Create Your Own Keyboard Shortcuts and Mouse Gestures

A Screenshot Tour Of Vivaldi, The New Power-User Web Browser

Not a fan of default keyboard shortcuts? No problem, viewing and changing them is easy. Just pop into the Settings panel and click the Keyboard tab. Here, you can view and customise every single action in Vivaldi with whatever keyboard shortcut you want.

Vivaldi also has Mouse Gestures baked in. You can quickly create custom gestures for navigation, like opening or closing tabs, moving forward or back and opening new tabs or opening a link in a new tab. These gestures are triggered either when you hold down the right mouse button and “draw” the gesture with your mouse, or when you hold down the Alt key and do the same thing. For example, you can draw an L shape to fast forward, or fling your mouse to the left to go back.

All About the Sidebar, Vivaldi’s Most Useful Feature

The sidebar is one of Vivaldi’s best features. You can open it by clicking the icon in the bottom-left corner of the browser. The sidebar houses four different features, all of which are useful, but two are pretty special.

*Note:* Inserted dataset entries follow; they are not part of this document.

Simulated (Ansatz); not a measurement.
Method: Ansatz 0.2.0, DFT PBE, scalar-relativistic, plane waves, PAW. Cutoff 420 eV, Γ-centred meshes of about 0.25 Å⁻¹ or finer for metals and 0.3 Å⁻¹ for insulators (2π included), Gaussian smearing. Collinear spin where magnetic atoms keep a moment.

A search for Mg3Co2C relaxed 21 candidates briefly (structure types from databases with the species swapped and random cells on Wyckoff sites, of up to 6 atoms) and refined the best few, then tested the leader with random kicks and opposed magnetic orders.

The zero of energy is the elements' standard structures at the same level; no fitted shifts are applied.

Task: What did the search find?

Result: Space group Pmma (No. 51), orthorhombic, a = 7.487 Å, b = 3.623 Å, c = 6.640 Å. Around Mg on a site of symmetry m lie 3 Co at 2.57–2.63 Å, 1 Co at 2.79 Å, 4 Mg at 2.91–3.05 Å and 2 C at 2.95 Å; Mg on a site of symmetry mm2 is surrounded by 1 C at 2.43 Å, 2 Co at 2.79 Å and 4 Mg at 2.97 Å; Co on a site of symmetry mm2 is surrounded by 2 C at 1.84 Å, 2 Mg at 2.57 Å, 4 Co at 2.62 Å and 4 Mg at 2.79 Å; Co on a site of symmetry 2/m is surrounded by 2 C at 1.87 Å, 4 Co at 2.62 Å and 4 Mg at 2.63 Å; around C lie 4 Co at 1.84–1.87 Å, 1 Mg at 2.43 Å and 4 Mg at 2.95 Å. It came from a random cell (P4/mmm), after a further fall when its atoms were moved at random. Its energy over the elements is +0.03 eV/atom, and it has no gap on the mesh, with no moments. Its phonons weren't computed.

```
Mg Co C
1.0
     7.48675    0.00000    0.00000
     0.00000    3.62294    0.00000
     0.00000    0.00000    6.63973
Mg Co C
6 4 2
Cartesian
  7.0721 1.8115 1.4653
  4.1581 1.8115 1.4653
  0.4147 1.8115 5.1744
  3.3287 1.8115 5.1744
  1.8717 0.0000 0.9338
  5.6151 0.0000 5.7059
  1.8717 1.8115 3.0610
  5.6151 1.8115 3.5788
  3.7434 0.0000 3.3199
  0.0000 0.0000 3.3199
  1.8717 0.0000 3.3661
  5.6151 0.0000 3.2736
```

Web Panels Put Two Sites Side-by-Side

A Screenshot Tour Of Vivaldi, The New Power-User Web Browser

Web panels are possibly the most useful feature in the sidebar. It’s like a “picture-in-picture” view for your browser, so you can view two sites together, side by side, and it’s especially useful if you’re comparing two stories, opening a related link on one page in the sidebar or browsing something like Imgur or Reddit where you’d like the main site in the sidebar and the new site next to it. This works best for web sites optimised for mobile, since the sidebar view will almost always be a streamlined, mobile-friendly version. To add a new site, just click the “+” icon in the sidebar and type in the URL.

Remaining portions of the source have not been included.